You can prove this by either energy methods or by maximum principles, but these methods need to be adapted to handle the fact your PDE is no longer linear. Here is how you can do it from each perspective:
- Via Maximum Principle/Comparison Principle
The trick here is to apply the Mean Value Theorem to $c$. Let $u,v \in C^2(\Omega)\cap C^0(\overline{\Omega})$ be solutions of the PDE. By the fundamental theorem of calculus, $$ c(u) - c(v)=\int_0^1 \frac{d}{dt}c(tu+(1-t)v)\,dt =\tilde{c}(x)(u-v) $$ where $$\tilde c(x) =\int_0^1 c'(tu(x)+(1-t)v(x))\,dt .$$ Then $\tilde c$ is smooth and nonnegative function (smoothness follows from smoothness of $c$, and nonnegativity from $c$ nondecreasing). Hence, if $w := u-v$ then $$ - \Delta w +\tilde{c}(x)w=0 \text{ in } \Omega \\ w =0 \text{ on } \partial \Omega, $$ and so it follows by the weak maximum principle that $w = 0$ in $\Omega$ i.e $u= v$.

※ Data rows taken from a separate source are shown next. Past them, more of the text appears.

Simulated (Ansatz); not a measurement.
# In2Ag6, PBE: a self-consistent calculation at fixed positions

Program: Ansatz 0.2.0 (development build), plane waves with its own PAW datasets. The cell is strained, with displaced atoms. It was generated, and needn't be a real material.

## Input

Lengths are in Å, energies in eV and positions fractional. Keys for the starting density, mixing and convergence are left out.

As an aside, you can use this technique to prove comparison theorems for a large class of quasilinear PDE or even fully nonlinear PDE, see for example Theorem 10.1 in Elliptic Partial Differential Equations of Second Order by Gilbarg and Trudinger.
- Via Energy Methods
Solutions to your PDE are precisely the minimisers of the functional $$ J[w] = \int_\Omega \frac 1 2 \vert Dw\vert^2 + F(w) d x$$ over the set of functions $\mathcal{A} = \{ w \in C^2(\Omega) \, \vert \, w =0 \text{ on } \partial \Omega \} $ (normally $w$ is in a Sobolev space, but for simplicity suppose it is $C^2$) where $$ F(z) := \int^z_0 c(t) d t. $$ Since $c$ is nondecreasing the map $z \mapsto F(z)$ is convex ($F''(z) = c'(z) \geqslant 0$) and $p \mapsto \vert p \vert^2 $ is also convex (this follows from Cauchy-Schwarz), so the functional $J$ is convex. Hence, if $u,v \in \mathcal{A}$ are minimisers of $J$ i.e. solve your PDE and $w = \frac 1 2 (u +v)$ then $$J[w] \leqslant \frac 1 2 J[u] + \frac 1 2 J[v]. $$ If $c$ is strictly increasing then $z \mapsto F(z)$ is strictly convex, so the above inequality is an equality if and only if $u=v$ (I believe this still holds even if $c$ is not strictly increasing). Since $u,v$ are minimisers $J[u]=J[v]\leqslant J[w]$, so $$J[w] \leqslant \frac 1 2 J[u] + \frac 1 2 J[v] \leqslant J[w]. $$ Hence,
$$J[w] = \frac 1 2 J[u] + \frac 1 2 J[v], $$ so $u=v$. If you haven't seen this before it may seem a little like black magic, but it a standard trick. If you want to read further, see Chapter 8 of Partial Differential Equation by Lawrence Evans, particularly Theorem 3 of 8.2.2.